Lauren Dubowski

Lauren Dubowski

she/her

lauren.dubowski@yale.edu

Dr. Lauren Dubowski is an artistic leader, producer, and writer. Her practice is grounded in dramaturgy, with a focus on building connections across disciplines, cultures, and languages. At CCAM, she curates and produces programming, working closely with the team, collaborators, fellows, and guest artists and curators, while shaping the center’s creative vision, communications, and community impact. She joined CCAM in 2021 as its inaugural Assistant Director and served as Interim Director from January to August 2025.
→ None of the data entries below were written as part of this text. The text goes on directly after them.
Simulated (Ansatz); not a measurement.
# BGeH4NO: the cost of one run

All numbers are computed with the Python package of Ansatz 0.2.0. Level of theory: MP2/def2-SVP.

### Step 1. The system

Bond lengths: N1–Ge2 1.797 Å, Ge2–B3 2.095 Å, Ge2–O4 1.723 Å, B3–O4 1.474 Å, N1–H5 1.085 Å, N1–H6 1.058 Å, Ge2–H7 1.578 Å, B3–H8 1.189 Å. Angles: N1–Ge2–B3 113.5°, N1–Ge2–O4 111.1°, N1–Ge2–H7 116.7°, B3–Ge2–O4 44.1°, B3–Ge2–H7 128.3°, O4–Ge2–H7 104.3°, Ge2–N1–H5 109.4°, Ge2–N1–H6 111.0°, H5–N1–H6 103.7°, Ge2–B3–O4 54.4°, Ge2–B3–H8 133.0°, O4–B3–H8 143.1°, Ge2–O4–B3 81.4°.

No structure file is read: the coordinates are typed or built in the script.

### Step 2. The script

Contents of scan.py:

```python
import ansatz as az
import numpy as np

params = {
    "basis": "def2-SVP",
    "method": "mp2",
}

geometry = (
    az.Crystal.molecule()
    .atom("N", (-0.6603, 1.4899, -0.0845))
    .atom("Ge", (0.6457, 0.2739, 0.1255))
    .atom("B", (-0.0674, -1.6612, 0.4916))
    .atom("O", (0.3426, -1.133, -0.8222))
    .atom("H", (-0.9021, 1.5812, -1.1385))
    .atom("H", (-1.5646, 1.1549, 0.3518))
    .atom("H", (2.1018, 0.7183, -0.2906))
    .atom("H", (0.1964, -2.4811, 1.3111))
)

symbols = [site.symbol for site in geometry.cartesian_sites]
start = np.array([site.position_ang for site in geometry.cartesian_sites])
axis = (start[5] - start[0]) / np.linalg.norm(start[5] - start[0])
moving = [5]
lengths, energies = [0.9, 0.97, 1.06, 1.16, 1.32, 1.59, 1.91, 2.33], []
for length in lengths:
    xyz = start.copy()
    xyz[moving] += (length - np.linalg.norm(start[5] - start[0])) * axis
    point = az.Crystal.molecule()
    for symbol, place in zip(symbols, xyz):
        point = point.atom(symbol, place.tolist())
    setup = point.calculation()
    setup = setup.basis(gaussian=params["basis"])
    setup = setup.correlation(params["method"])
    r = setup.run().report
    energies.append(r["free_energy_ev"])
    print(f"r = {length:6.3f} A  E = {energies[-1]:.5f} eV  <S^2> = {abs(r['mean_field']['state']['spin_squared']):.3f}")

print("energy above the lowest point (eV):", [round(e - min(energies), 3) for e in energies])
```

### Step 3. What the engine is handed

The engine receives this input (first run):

At CCAM, Lauren directs the Studio Fellowship, which provides mentorship, support, and exhibition opportunities for creators from Yale and New Haven in yearlong projects across art, installation and performance, and sound. She serves as the lead producer for CCAM events and exhibitions, has developed key programs like CCAM Fest, CCAM MIX, and CCAM Sponsored Courses, and initiated an open call process to invite students, faculty, staff, and community members to share their work as part of CCAM programming. Lauren has spearheaded collaborations with international artists and curators including Fabiola Alondra, Lacina Coulibaly (with the Yale Art Gallery), Tusia Dabrowska, Wiktor Freifeld, Reshma Srivastava (in collaboration with Yale School of Art students), Rashaad Newsome (in collaboration with Tavia Nyong’o), Sarah Oppenheimer, Tamara Shogaolu, Jody Sperling and Time/Lapse Dance, and others.

Lauren has played a central role in the development of CCAM’s operations and team structure, including the design of staff, fellow, and student positions, as well as on communications and publication projects. She has also cultivated collaborative partnerships at Yale and off-campus, including with the Beinecke Rare Book and Manuscript Library, Yale Ventures, and the MacMillan Center for International and Area Studies, as well as the International Festival of Arts & Ideas in New Haven. She has written for the CCAM Maquette, exhibited her creative work in the ISOVIST Gallery, and engaged in research projects with the Yale-HP Curricular Technology Project (including serving as its Principal Investigator in 2025), as well as Ultra Space. Lauren has represented CCAM at international events, conferences, and festivals including CEC ArtsLink, the IDFA DocLab Summit, Helsinki Biennial, and the University-Industry Colloquium in South Africa.

Prior to joining CCAM, Lauren held a Fulbright fellowship to Poland, later working there on international editorial, writing, and translation projects with arts and cultural institutions such as the Adam Mickiewicz Institute, Łódź Museum of Art, and Warszawa Biennale. She also produced award-winning media projects with Ado Ato Pictures in the Netherlands, which were supported by partners including the Dutch Creative Industries Fund, Fritt Ord Foundation, and Sundance and presented at festivals like MoMA Doc Fortnight, Sheffield Doc/Fest, and Tribeca Immersive. She was also Luce Scholar in Indonesia, with an additional focus on Japan. Lauren was a founding member of the theater company Guilty by Association (Canada) and worked with artists from Headlong and Pig Iron Theatre Company to establish the Headlong Performance Institute in Philadelphia. She has written for publications like European Stages, and her translation work has been supported by the American Literary Translators Association (ALTA).

Lauren earned her DFA and an MFA in Dramaturgy and Dramatic Criticism from the David Geffen School of Drama at Yale. Her dissertation received the university-wide Theron Rockwell Field Prize, and her research was supported by the MacMillan Center, as well as the U.S. Department of Education’s Foreign Language and Area Studies Program. As part of her graduate work, she served as Co-Artistic Director of the Yale Cabaret and Web Editor of Theater magazine, trained in theater for social change in Tanzania, and held teaching fellowships in Dramaturgy and Dramatic Criticism, Film and Media Studies, and Theater Studies. Lauren holds a BA/MA in French and Francophone Studies from Bryn Mawr College and studied theater at Swarthmore College.